Example 7-24 selects the range of the first two book titles in the
books test array column from the favorite_books table.
Even though the first returned row has only one title, it is still returned as an array with one member value.
Example 7-24. Selecting array values with slices
booktown=# SELECT books[1:2] FROM favorite_books;
books
------------------------------------------
{"The Hitchhiker's Guide to the Galaxy"}
{"The Hobbit","Kitten, Squared"}
(2 rows)
Array slices can be somewhat unpredictable with multidimensional arrays as of PostgreSQL 7.1.x. It is therefore
recommended to stick to exact subscript values when working with multidimensional arrays until this support is
improved.
It can be useful to know the number of values stored in an array. You may use the
array_dims() function to accomplish this. It accepts as a parameter a single identifier,
which is the name of the array column that you wish to perform the function on. The result is returned as a character
string describing the array with the same syntax used in array slices. Example 7-25 calls the
array_dims() function on the books column of the
favorite_books table.
Values in array columns may be modified in one of three ways:
Complete modification
The entire array may be replaced with a new array constant.
Slice modification
A slice of an array (range between two values) may be replaced with a new array constant. The new array
constant should have the same number of values within it as the splice to be updated.
Element modification
An individual value in the array may be replaced with a new constant of the base type of the array. You
use a subscript to specify which array value to replace.

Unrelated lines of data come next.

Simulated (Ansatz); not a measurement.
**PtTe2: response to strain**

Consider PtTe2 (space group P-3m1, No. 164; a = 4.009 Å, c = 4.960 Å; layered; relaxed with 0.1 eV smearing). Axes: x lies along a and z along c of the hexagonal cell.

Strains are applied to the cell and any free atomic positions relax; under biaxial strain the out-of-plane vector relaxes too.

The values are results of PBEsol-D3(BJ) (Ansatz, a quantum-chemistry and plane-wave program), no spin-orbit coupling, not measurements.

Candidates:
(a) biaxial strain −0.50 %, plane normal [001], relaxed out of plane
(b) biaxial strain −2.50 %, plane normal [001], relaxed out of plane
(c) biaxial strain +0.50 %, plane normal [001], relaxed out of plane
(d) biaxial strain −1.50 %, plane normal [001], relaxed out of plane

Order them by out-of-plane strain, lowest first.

Replacing an array value with a new array puts no restriction on the number of values within the new array. There
need not be the same number of values in the new array as in the existing one.
For instance, suppose that the employee with id 102 wishes to add another favorite book to his
list in the favorite_books table. This is achieved with an
UPDATE statement in Example 7-26 which completely
overwrites the previous value.
Example 7-26. Completely modifying an array
booktown=# UPDATE favorite_books
booktown-# SET books='{"The Hitchhiker\'s Guide to the Galaxy",
booktown'# "The Restaurant at the End of the Universe"}'
booktown-# WHERE employee_id = 102;
UPDATE 1
The same approach used in Example 7-26 can be used to set a slice of an array by
attaching a slice descriptor to the end of the target identifier (e.g., books[1:3] would
refer to the first, second and third values in the books array column). More commonly,
though, situations arise where a single value within an array needs to be modified, instead of the entire array, or a slice
of an array.
Updating a single value in an array is done by attaching a subscript to the target identifier to indicate the
specific value to be modified. Example 7-27 updates the first array value of the
books column, in the favorite_books table.
Example 7-27. Modifying an array subscript
booktown=# SELECT books[1] FROM favorite_books;
books
------------------------------------------
The Hitchhiker's Guide to the Galaxy
The Hobbit
(2 rows)
booktown=# UPDATE favorite_books
booktown-# SET books[1] = 'There and Back Again: A Hobbit\'s Holiday'
booktown-# WHERE books[1] = 'The Hobbit';
UPDATE 1
booktown=# SELECT books[1] FROM favorite_books;
books
------------------------------------------
The Hitchhiker's Guide to the Galaxy
There and Back Again: A Hobbit's Holiday
(2 rows)